I read bunches of stuff on the internet, some of it informative, some of it entertaining, some of it so-so, some of it brilliant. Lately I’ve come across a couple things worth sharing.
First up, Glennon. Do you know her? I didn’t until last week and then I promptly fell in love with her. It’s her writing, her honesty, her humor—I stayed up late one night just soaking it all in.
It was through Glennon that I got introduced to The Bloggess. (This is the second point.) I’ve known about the bloggess for ages, but I never really read her. I still may not read her regularly, but you have got to, simply MUST, read her chicken story. I SO need to get myself a chicken made out of metal drums.
That I can enjoy both down-and-dirty bloggers like the bloggess (she’s a little crass) and intentional, steady, the-earth-is-our-mother bloggers like SouleMama intrigues me. I respect the latter very much, especially the respectful sweetness with which she depicts their marriage. But me and my husband are much more like the former, all angst and metal chickens. So I read both blogs, ponder and snort, and then go about my life (while keeping one eye peeled for a large metal chicken to haul into battle with me).
(That wasn’t really a point.)
The third thing I’ve found is this little gem of a post by Swonderland. It’s about time and aging, and she says it all perfectly. I wish I wrote it.
Fourth and Fifth, Luisa made my roasted corn dish. It’s not really mine (I found it in Bon Appetit), but because I made it first I own it a little more than she does, I like to think. (Oh? That’s not how it works? Well, okay then . You win.) And upon my recommendation Sarah read Life of Pi and liked it and if you haven’t read it yet you should. (Also, she posted this quote by Carl Frederick Buechner, “They may forget what you said, but they will never forget how you made them feel.” I’m not sure if I should be relieved or worried.)
Sixth, this little video of Elizabeth Gilbert lecturing on genius and creativity is a good one. If you have an artistic side (and most people do, I think), you’ll welcome the twenty minutes of enlightenment.
Seventh, a quote from Misha Leigh’s blog.
I have a friend who talks about how we live our life in teaspoonfuls instead of big drinks. We often are so thirsty for the big gulps, she says, that we miss the perfect teaspoons of joy right there in front of us.
She said to me that she thinks this is the way love works, too. We wish it would work instant miracles and create dramatic change – but instead love tends to chip away tiny bits of change at a time. And if we hang in there long enough, and celebrate the teaspoonfuls, eventually, sometimes, we do sometimes see some big redemptions.
I get impatient with all the little teaspoons that make up my day. I like big action, big talk, big taste, big happiness. Yet my life is made up of hundreds of these teaspoons of joy. Hundreds, people. And I have the gall to get impatient with them? I have so much to learn.
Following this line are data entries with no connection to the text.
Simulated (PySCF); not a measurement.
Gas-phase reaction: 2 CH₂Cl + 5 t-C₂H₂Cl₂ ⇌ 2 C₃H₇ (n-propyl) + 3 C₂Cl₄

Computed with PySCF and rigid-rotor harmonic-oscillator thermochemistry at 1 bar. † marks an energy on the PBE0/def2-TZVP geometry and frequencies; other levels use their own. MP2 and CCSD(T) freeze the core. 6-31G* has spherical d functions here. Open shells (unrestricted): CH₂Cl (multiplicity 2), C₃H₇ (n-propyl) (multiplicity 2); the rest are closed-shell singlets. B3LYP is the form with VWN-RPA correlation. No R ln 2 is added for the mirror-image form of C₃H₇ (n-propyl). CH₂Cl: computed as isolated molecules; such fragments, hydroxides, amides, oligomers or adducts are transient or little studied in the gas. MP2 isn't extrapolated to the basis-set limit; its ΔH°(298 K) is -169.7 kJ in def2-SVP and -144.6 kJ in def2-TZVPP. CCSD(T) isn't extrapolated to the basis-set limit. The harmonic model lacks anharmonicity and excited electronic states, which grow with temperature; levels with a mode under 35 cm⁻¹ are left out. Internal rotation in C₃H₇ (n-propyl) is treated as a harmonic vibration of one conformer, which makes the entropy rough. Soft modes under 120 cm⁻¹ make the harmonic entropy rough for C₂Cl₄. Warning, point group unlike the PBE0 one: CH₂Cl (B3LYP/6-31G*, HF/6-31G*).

This same time, years previous: peach cornmeal cobbler and fresh peach ice cream, tomato and red wine sauce, vegetable beef soup, mustard eggs, and Russian pancakes
The quote from Misha Leigh reminded me of an extremely thought-provoking book I read recently that makes the same point (among others): One Thousand Gifts, by Ann Voskamp. To quote you, "I wish I wrote it" and "I have so much to learn."
I a cracking up at this chicken story…
Exactly what you said – I have been thinking about impatience all day (specifically my own) and wondering if so much of the pain that I do feel about hard things really boils down to just impatience with slow change. When really? It's all a gift!
So: what you said. Better than I did.